There is always a chance it passed you by, but this Wednesday was D-day for local authority housing finance bods.
The D in this case stands for determination, because Wednesday was the day that 171 English councils finally received the letters telling them how much they owe the Treasury – or in a few lucky cases, how much the Treasury owes them – in exchange for taking control of their housing revenue.
The postman didn’t bring any surprises for council treasurers, given that the settlement figures were more or less identical to those outlined by DCLG back in November.
While councils are pretty happy with the deal they’ve struck – ‘short-term pain for long-term gain’ is how one described it to me – there could still be a sting in the tail.
Because the thing about debt is, of course, that you have to pay the bugger off at some point. To do that, they will have to borrow from the Public Works Loans Board – the government-backed public sector lender.
And, like those sofa pushers to the jilted generation DFS, the PWLB seems to be in the throes of a never-ending sale, whereby debt is priced significantly cheaper than on the open market.

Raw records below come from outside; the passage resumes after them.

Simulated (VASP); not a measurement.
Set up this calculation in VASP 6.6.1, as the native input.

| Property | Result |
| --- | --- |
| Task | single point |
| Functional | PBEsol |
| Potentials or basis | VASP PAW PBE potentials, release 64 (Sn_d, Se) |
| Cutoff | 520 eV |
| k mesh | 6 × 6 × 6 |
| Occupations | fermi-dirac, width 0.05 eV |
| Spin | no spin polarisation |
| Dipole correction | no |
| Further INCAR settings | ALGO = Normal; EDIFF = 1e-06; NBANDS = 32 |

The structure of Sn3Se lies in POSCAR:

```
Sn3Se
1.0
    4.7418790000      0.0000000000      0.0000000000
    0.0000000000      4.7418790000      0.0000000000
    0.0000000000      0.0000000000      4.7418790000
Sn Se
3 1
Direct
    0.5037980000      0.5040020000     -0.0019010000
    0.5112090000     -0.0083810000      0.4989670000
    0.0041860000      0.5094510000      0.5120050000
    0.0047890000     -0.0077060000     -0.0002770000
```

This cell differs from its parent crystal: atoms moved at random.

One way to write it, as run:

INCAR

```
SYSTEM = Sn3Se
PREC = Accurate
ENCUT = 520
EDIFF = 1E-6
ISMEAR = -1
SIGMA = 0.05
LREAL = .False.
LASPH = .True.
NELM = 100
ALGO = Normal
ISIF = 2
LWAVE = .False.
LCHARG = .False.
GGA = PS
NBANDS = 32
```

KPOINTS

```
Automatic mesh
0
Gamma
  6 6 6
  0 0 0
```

But, that pricing only equates to the amount that the PWLB chucks on top of the underlying interest rate – something that is not guaranteed always to be so low. And the Treasury, in its infinite wisdom, has deemed that all local authority borrowing authority must be done on one day - 26 March.
Councils are, as is their wont, a wee bit concerned about suddenly seeing interest rates shoot through the roof immediately before they have to take on the debt and have called on the Treasury to safeguard them against any turbulence. The risk, they say, is small but the consequences could be serious.
All indications from the Treasury are that no such safeguards will be put in place, however much wailing and gnashing of teeth goes on between now and March. Whatever the ultimate rate, councils will still get a pretty good deal, they say. And they will, but long-term business plans need a degree of certainty when it comes to interest payments that go beyond ‘a pretty good deal’. No certainty means no forward planning.
Whether the Treasury’s decision is purely designed to inject a degree of excitement into what many might see as a rather dry (if hugely important) topic, no one knows.
Whatever the reasoning, the days leading up to the 26th are going to be, in Sir Alex Ferguson’s immortal words, ‘squeaky bum time’ for councils. My advice – wear a clean pair.